Euro Continues to Crash


Trichet will save the euro like he did Credit Lyonnais!

THE euro crashed to new lows against the pound and the dollar yesterday,
deepening the crisis of confidence in the single currency. This prompted
fresh warnings that the high level of sterling was crippling British
industry, but Tony Blair ruled out intervention to reduce its value.

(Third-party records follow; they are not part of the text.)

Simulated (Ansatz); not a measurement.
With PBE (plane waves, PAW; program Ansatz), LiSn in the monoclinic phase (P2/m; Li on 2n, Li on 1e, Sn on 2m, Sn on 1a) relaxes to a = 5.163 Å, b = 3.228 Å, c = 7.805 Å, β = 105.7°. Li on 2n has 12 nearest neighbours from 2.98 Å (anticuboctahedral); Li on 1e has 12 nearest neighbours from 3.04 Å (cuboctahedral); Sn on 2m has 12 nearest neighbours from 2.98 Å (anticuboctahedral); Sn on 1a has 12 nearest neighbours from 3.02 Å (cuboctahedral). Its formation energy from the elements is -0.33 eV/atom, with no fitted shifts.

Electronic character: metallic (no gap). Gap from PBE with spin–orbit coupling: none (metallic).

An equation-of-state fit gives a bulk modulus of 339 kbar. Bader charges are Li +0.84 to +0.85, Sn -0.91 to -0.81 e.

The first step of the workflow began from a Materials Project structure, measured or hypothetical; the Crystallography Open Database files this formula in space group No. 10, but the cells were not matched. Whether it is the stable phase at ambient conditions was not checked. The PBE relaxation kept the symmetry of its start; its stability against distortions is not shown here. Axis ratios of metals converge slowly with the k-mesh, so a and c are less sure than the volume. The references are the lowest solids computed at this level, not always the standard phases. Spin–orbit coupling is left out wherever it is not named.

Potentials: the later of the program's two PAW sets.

At the close in London, the euro was valued at 57.08p, down from 58.12p
overnight and a launch value of 71p. It closed at 89.18 cents against the
dollar, down from 90.77 cents overnight and a launch value of $1.20. It was
the first time the euro had fallen below 90 cents, an important benchmark for
the currency, since its launch last year.

While the continuing fall means that British holidaymakers on the Continent
will get more foreign money for their pound, the price of British exports has
risen by 20 per cent in euroland. If, as expected, the Bank of England's
Monetary Policy Committee raises interest rates today by a quarter point to
6.25 per cent, the pound could rise still higher against the euro.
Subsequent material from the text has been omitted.